Deputies will recollect that when that speech was made by the Taoiseach, the commodities subject to taxes were what we in this country regarded as the traditional tax revenue commodities: beer, tobacco, petrol, income tax, surtax and perhaps a few others. Compared with the proposal enshrined in this Bill, they were infinitesimal in number compared with the limitless range of commodities affected by this measure.
One of the objections which was expressed not merely by the trade concerned but by all those who have written or spoken on this matter is the indiscriminate nature of the tax. In fact, I notice from the booklet which was published—and I gather from discussions with trade representatives— that this is to be a free for all. This booklet on the turnover tax says at page 7:
There may be special problems for retailers dealing in pre-packaged goods and commodities sold in small quantities at standard prices. These problems are capable of solution by adjustment of quantities and prices and the Minister for Finance is actively seeking the co-operation of the trading interests concerned in the matter. Slight changes in standard prices or quantities may, therefore, be expected but each retailer will continue to be free to decide the prices he will charge.

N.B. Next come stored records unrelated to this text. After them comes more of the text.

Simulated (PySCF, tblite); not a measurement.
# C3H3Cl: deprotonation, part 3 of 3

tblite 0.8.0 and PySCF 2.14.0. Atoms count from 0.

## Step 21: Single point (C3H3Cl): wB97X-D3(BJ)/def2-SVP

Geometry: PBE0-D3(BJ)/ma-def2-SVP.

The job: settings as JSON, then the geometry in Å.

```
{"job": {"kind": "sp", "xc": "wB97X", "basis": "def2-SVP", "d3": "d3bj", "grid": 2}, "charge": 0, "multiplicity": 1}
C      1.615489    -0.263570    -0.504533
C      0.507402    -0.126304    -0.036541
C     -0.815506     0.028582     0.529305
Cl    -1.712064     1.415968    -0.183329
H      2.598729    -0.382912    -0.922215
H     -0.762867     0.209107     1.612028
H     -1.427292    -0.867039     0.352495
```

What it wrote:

I remember a few years ago, when the obligation to sell bread by weight was removed, the vociferous criticism by the present Government when in Opposition, the criticism that people were being sold goods below a certain weight. Since then we have had here a Prices Bill which has been consigned to the archives and we also have the Fair Trade Commission. The Fair Trade Commission regulations as well as the legislation make it obligatory on traders not to enter into any agreement with wholesalers to fix prices or to agree on any restrictive practices. Any suggestion similar to that contained in this booklet would be contrary to the principles of the Fair Trade Commission. We must decide now is it proposed to jettison the policy behind the Fair Trade Commission, to jettison the general agreement not only in this House but throughout the country that fair trading rules should operate because the proposal in this booklet and the indications given at discussions which these traders have had is that they can make some arrangement and some adjustment in weight.
I do not believe there is in any country that has not a decimal system a satisfactory method available for operating a purchase tax. Sweden is a country in which there are comparable taxes but in Sweden there is a suitable small value coin available because of the decimal system but in this country under the present sterling system it is impossible for traders selling goods to operate this tax. It is relatively easy to suggest that, where people pay a grocery bill at the end of the week, the bill can be totted up and the two-and-a-half per cent marked on it but the average individual does not confine his purchases to one purchase at the end of the week. Every household finds that it has to buy certain commodities at different times and in different quantities and so far as small sales of essential foodstuffs are concerned this tax will press at the same rate on those commodities as it will press on a television set or some other electrical gadget that is not in general use or essential.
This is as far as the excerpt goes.